Three jailed over home invasion to collect debt

Three men who worked for a security firm - including the man who bashed Nan Withers and left her for dead in 1997 - have received long jail terms for stand-over tactics including threats and armed robbery.

They were told that their home invasion to collect on a debt must have terrified the two residents who were held against their will, had $4000 property taken, and were told they could be shotgunned and dumped in the Waimakariri River.

The heaviest jail term of seven years was reserved for Harry Goulding Houkamau, who was jailed for 10 years in 1997 for his armed robbery of a shop, when he bashed pensioner Nan Withers with a jack handle.

She had a fractured skull and needed 75 stitches in her face and head. The attack prompted a citizen-initiated referendum calling for harsher sentences for violent offenders.

Houkamau, 36, Shane Michael Ford Wakefield, 23, and Charles Bruce Wharekawa, 29, had all pleaded guilty to charges of kidnapping and armed robbery for the sentencing by Christchurch District Court Judge John Cadenhead today.

Wakefield and Wharekawa were given five-year terms.

Crown prosecutor Anne MacGoughan said the three had gone to the house to recover money owed by one of the occupants to Wakefield, for repairs after a motor accident. Some irregular payments had already been collected.

Judge Cadenhead said: "I take a serious view of this offending. People should realise they can't go into other people's homes and intimidate them in the way you have done. One would like to think that in New Zealand this type of conduct doesn't occur."

The two residents had recovered from the shock of the offending, but they must have found the incident extremely traumatic.

Defence counsel Steve Hembrow said Houkamau, 36, who is deaf, was ashamed of his criminal history - he has 43 previous convictions - including the bashing of Mrs Withers.

He had written apologies to the victims in this case. He had been in employment for three years and now had a partner for the first time in his life.

"He is very concerned that he may lose his family - the first family he has ever had - as a result of this offending."
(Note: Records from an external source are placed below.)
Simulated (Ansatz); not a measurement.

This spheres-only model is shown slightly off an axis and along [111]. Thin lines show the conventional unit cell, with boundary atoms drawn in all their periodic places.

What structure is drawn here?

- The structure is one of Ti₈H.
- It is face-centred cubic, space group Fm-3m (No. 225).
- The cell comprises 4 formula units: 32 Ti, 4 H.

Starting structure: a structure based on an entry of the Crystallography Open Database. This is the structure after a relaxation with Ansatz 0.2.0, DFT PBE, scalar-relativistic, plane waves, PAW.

Wakefield had no significant criminal history, said his counsel Craig Ruane. The offending had occurred "when things spiralled out of control".

A reasonable amount of the property taken during the incident had now been recovered.

For Wharekawa, who has 39 previous convictions, defence counsel David Bunce said the victims had not been hurt.

His client now had a partner and had been taking his parenting responsibilities seriously.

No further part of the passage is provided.